Impact of sales promotions on brand preference after promoting period has been the debatable topic for years1. Advertising was believed to be the primary tool in the marketing mix, if not the only one, for branding. While promotions were believed to be the temporary tool used to stimulate sales volume or to help accomplish short-term objectives. “It is generally assumed that enhancing a product with features that do not negatively affect other attributes, such as offering a free premium or sweepstakes, can only help short term sales”2. Gedenk and Neslin claimed that experimental proof collected supports that promotions can be strengthening if consumers already develop positive attitudes towards the brand, and this will be particularly true when using non-price promotions. “Non-price promotions are even more effective because they enhance rather than hurt repeat purchasing.

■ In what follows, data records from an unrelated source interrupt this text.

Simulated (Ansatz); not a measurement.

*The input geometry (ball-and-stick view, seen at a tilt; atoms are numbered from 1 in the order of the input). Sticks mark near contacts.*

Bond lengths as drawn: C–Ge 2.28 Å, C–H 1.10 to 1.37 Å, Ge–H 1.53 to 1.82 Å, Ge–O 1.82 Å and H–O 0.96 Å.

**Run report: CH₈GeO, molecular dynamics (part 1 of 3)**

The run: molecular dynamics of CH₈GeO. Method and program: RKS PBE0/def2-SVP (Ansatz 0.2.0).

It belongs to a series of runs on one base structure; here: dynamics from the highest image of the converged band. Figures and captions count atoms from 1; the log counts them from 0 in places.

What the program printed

So even though they are not quite as effective in the short-term, their stronger long-term effects enable them to generate more sales” 3. To support Gedenk and Neslin, the PMA/Northwestern University 2002 study, Promotion, Brand Building and Corporate Performance Research also illustrated that brand experience, and relationship between brand and its consumers may be enhanced using promotions. Van Heerde and Neslin discovered the same results proving that long-term consumer behavior may be affected by promotions4. Whereas Palazo?n-Vidal and Delgado-Ballester believed that price-promotions are less effective in branding due to their focus on the monetary association (the price)5. Simply put, they drive people to become more price-sensitive and habituate them to look for bargains whenever they intend to buy something.
Price discounts have conventionally been the robust form of sales promotions, consumers expectations move from quality improvement to price reduction, and hence simply decreasing prices is indeed problematic6. Darke and Chung conducted a research to investigate the pros and cons of price cuts in comparison to other promotional programs such as everyday-low-prices (EDLP) and free gift. The research demonstrated that free gifts were more effective in improving quality perceptions towards the brand and delivering value to consumers than EDLP promotional strategy1. Bawa and Shoemaker developed a model to examine the impact of free samples on incremental sales and brand preference.
They found that free samples plays an crucial role in producing brand loyalty, and generate sales after the trials due to a high level of customer’s retention, increase in purchase probability among those who have tried the brand with a sample2. A meta-analysis integrating 51 studies was conducted by DelVecchio, Henard, and Freling to assess the findings of earlier published studies that relates the application of sales promotion to implication of post-promotion brand choice. They found out that in general, sales promotions statistically have little effect on brand preference beyond the time promotion are in effect. Nevertheless, based on the degree of congruency between types of promotions and the promoted products, promotions can either improve or erode the brand loyalty3.